I have given a week and more to the Biennial Meeting of the National Council of Women of the U.S.A. at Detroit.  I have used my influence backed by Dr [Thelburg] and Prof Whitney of Vassar and others devoted to what the Council was formed to do, to take the Council out of the hands that have so long ruled and to [frustrate] the band of super-"patriotic" societies that had determined to place in the President's office a Woman's Relief Corps woman who sees red every time peace is mentioned and was the moving element in the expulsion of the W.I.L.P.F.

I wrote Mrs Moore after the occurrence with our League that "the action taken showed that the soul of the Council was dead and that it could not have even an honorable funeral."

I then thought I should never attend another meeting after the Quinquennial at Washington when Mrs Post and I sat as Fraternal delegates to the International body of the Council ↑a delegate for W.I.L.P.F.↓

During my trip abroad, this past summer, however I saw what confusion would result in European circles of organized womanhood if our Council should become just a union of the ten or more patriotic societies which were trying to take possession of it; and the election of a chosen candidate for Pres. would be a signal for the League of Women Voters, the Federation of Women's Clubs the University Women and many others to retire from the Council in this country.

I also saw in Geneva a confusion of thought in high places as to what the women of America thought and would support in the Commissions of the League of nations connected with the interests of women and children, and which confusion could only be resolved by some united action which the Council alone, if properly equipped and officered, could render.

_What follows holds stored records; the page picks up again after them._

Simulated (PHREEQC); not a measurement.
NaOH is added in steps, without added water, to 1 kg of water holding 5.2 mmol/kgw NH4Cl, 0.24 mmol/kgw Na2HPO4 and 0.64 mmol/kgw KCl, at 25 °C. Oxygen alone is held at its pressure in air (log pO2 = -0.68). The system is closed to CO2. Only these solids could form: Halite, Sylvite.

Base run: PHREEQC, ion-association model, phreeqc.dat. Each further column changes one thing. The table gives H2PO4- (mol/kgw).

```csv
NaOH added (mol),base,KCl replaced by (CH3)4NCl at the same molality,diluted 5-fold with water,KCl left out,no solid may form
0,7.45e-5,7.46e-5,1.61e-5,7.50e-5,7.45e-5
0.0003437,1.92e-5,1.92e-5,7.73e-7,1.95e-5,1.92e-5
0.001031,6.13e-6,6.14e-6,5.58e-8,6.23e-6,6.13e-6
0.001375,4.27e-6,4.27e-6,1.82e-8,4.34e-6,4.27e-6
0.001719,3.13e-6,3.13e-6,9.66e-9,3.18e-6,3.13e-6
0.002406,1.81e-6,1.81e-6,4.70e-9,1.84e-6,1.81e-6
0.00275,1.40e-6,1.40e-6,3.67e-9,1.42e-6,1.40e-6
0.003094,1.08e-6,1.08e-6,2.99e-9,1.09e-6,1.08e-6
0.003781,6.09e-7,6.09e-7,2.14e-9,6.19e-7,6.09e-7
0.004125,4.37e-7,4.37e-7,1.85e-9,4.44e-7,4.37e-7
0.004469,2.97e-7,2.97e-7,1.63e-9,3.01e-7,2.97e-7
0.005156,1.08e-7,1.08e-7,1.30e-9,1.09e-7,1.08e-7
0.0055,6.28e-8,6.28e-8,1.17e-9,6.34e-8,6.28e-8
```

I therefore decided to send out the [enclosed] message, I cannot take time to tell you the complications, far more than I had imagined in advance, which met me at Detroit. I had hesitated to go by Dr Telberg and I alone of all the we women who met at the formation of the International and National Councils in 1888 survive in active influence in the Council and Prof Whitney assured me nothing vital could be done without my presence. I went out therefore and for the first and I hope the last time in my life acted as "campaign manager" in a struggle for office.

Dr. Katherine Bement Davis was our first choice for President [although] personally (had she had financial ability to undertake it) I wanted Mrs Glen Laven Swiggit of Washington from her Pan-American service, as my first choice.

At the last minute we received the absolute refusal of Dr. Davis in whom all the progressives had such confidence to allow her name to be used in nomination. 

Dr. Valeria Parker was on the spot and my influence with the American Social Hygiene Assn of which she is a salaried staff officer seemed to make it safe to use her name for President and she made a fine place in the hearts and min minds of the delegate at once.

Knowing her entire loyalty to the highest patriotism and the broadest internationalism and the fact that she has already made for herself a place in Europe with such leaders as Lady Astor and the leaders ↑officers↓ of the International [page 2] Council of Women and is persona [grata] with the Federation of Women's Clubs and other big organizations now in the National Council, I felt it right to make her President and we did it.

In time she will institute proceedings (I whisper in your ear alone) to invite the U.S.A Section of the W.I.L.P.F back into the fold. She is a real peace woman.

The "patriotic" women who are a mediocre set of groups in the Council got scared by the "spider-web" business and the Lund woman, and so sent full delegations of their several societies to the Detroit meeting while the big societies had small delegations not recognizing any special need and having spent themselves on the Washington Quinquennial of the International.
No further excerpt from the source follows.